NenuFAR will be the world-class radio telescope with the best performance / cost ratio, with a total cost of order of € 10 million, funded mainly by the Region Centre-Val-de-Loire and the Region Ile-de-France, with contributions from the CNRS, the Paris Observatory, the Agence Nationale de la Recherche, and the Graz Space Research Institute. Currently 75% funded, NenuFAR is 60% built, in testing, commissioning and calibration phase. It will start its « Early Science » phase in 2019. Visit this site for results!
NenuFAR will be a triple instrument:
NenuFAR is – together with LOFAR – labeled “National Research Infrastructure” by the French Ministry of Higher Education, Research and Innovation. It is also an official pathfinder of the future international radio telescope SKA (Square Kilometer Array – https://www.skatelescope.org & https://www.skatelescope.org/precursors-pathfinders-design-studies/)
Based on the antenna originally developed by Burns Industries for the LWA radio telescope (USA), the “NenuFAR” antenna, coupled with a specially designed preamplifier in collaboration with the “Subatech” (IN2P3) laboratory, presents performance today unmatched in its observed frequency band. Eventually, 1938 will be deployed on the NenuFAR site.
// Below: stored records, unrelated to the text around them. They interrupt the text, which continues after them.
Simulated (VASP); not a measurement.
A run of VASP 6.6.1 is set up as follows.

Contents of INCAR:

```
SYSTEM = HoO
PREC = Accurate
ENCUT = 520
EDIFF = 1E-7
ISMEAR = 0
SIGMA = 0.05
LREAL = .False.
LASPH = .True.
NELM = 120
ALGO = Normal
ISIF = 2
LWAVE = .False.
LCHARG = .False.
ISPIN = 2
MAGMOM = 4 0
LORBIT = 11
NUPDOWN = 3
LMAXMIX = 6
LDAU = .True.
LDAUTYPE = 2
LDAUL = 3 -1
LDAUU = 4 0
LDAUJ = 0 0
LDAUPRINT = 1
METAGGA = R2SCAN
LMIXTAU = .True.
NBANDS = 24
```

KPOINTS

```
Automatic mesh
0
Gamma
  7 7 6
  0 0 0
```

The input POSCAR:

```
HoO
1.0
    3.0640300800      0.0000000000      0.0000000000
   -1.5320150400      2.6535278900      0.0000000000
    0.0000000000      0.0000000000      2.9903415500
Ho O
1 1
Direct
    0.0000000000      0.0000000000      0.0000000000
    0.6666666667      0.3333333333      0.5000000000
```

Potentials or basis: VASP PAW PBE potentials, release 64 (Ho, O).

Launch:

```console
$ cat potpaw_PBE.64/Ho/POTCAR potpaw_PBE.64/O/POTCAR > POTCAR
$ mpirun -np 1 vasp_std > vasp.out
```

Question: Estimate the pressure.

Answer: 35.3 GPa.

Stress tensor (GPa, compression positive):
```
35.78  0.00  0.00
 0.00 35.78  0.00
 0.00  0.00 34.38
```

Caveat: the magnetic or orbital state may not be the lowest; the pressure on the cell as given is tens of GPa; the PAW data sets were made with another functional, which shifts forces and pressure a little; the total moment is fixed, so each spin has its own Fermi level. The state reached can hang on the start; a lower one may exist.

The antennas are grouped by subsets of 19 antennas called mini-arrays, whose topology has been studied to optimize the overall response of the radio telescope (antenna arrangement in the mini-array, rotation between mini-arrays). NenuFAR’s 96 mini-arrays are electronically controlled to point the radio telescope beam in the direction of the celestial source being studied.
On a concept proven for several decades as part of the scientific exploitation of the Nançay Decameter Array of the Nançay Radio Observatory, the phasing system of the mini-antenna arrays, whose role is to point the resulting beam in the direction of the celestial source studied, is built by the SME “Intercept-Trégor”. It uses coaxial cables to achieve the delay times that underlie the phasing. Each mini-array is controlled by a control-command system built by the SME “ALSE”. Fiber optic transmission and a dedicated design ensure that this system does not produce any interference signal that may affect the operation of the instrument
The analog outputs of the antenna mini-arrays are acquired by a receiver based on fast ADC boards. Based on specifications defined at the Nançay Radio Observatory and largely inspired by the LOFAR receiver code, the ALSE company developed a receiver for NenuFAR consisting of 24 boards digitizing the signals of the 96 mini-arrays simultaneously at a rate of 200 MHz. This receiver delivers both data at low temporal resolution (typically 1 “spectrum” per second) for the individual arrays and for the phased beam of the telescope, but also very high-speed data streams intended to feed dedicated receivers (machines dedicated to the study of pulsars, to the creation of “time-frequency” planes, dedicated system for “SETI” studies, correlator for the imaging functionality ….)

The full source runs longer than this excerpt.